Hi and welcome to this video on text summarization. We're going to go ahead and build a really simple easy to use text summarizer using Google AI's T5 model. So this is insanely easy to do. Altogether we actually only need seven lines of code and with that we can actually summarize tech using Google's T5 model which is actually the cutting edge in terms of text summarization at the moment.

So it's really impressive that we can do this so easily and we'll just run through really quickly and see what we can do. So we need to import Torch and the Transformers library. And from the Transformers library we just need the auto tokenizer and auto model with LM head.

Whilst they're importing we can initialize our tokenizer and model. So all we do for this is tokenizer and then we load our tokenizer from pre-trained. And we will be using the T5 base model. Then we do the same for our model except with the auto model with LM head plus.

And we also need to make sure that we return a dictionary here as well. Okay for this we're going to take some text from the PDF page about Winston Churchill. And we will just take this text here. I've already formatted it over here so I'm just going to take this and paste it in.

But this is exactly the same as what I highlighted just here without the numbers and headers. So we run that and we simply build our input IDs. So all we're doing here is taking each of these words splitting them into tokens. So imagine if we split one sentence into a list of words we would have this his first speech as prime minister.

Each one of these words would be a separate token. So we split them into those tokens and then we convert those tokens into unique identifier numbers. Each of these identifying numbers will be used by the model to map that word, which is now a number, to a vector that has been trained and represents that word.

I've summarized at the front here. Followed by our sequence. Because we are using PyTorch we want to return PT tensors. And we set a max length of 512 tokens, which is the maximum number of tokens that T5 can handle at once. Anything longer than this we would like to truncate.

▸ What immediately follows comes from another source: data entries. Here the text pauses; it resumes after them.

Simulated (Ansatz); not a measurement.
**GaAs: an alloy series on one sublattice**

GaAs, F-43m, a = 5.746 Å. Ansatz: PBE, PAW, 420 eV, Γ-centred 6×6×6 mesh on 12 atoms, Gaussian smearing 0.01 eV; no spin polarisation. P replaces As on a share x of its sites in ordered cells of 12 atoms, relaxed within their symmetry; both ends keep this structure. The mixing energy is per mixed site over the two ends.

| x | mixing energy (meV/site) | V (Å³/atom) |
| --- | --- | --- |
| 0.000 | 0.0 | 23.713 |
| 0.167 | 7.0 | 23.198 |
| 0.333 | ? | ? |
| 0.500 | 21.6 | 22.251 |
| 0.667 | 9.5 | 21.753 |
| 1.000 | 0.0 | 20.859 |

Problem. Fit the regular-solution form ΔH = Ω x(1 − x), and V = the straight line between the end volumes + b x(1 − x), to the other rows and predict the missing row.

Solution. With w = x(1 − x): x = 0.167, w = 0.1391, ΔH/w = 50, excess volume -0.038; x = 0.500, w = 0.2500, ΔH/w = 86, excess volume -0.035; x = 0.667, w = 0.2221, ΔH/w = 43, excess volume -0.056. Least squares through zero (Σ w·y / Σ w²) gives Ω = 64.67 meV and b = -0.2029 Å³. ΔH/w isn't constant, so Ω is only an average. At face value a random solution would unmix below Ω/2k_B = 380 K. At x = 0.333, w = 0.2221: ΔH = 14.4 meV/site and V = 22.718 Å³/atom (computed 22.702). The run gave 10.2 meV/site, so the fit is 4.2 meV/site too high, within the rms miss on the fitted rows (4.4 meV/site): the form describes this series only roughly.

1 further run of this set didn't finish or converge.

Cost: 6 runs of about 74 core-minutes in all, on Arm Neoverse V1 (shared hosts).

So now we can have a look at those inputs and we can see we have our tensor of input IDs. Now we need to run these input IDs through our model. So we do model generate and this will output a this will generate a certain number of output tokens which are also numeric representations of the words.

Now all we need to do here is pass our inputs and then we give a max length and minimum length as well. This just tells the model we do not want anything longer than we're going to use 150 characters and anything less than 80 words. Now we have a length penalty parameter here as well.

So the higher the number the more the model would be penalized for going either below or above that min and maximum length. We're going to use quite a high value here of 5. And we use two beams. Now what we also need to do here is actually pass these into another variable outputs and then when we want to access these outputs we will use outputs 0 as this is the tensor containing our numeric word IDs.

Now we can use tokenizer again to decode our outputs. So this is converting our outputs from the numeric IDs into text. And we also want to give that to another variable. Finally we can print our summary. And here we can see that the model has taken some of the information I think entirely from this second paragraph here and created a summary of the full text.

Out of the box this is pretty good because if you read through this it includes a lot of the main points. Now the first paragraph isn't that relevant and I would say the final paragraph is not either. Most of the information that we want from my point of view is in the second and third paragraph.

Now the model has quite clearly only extracted information from the second paragraph which is not ideal but for an out of box solution it still performed pretty well. So that's it for this model. I hope this has been pretty useful and insightful as to how quickly we can actually build a pretty good text summarizer and implement Google's T5 model in almost no lines of code.

So I hope you enjoyed and I will see you in the next one.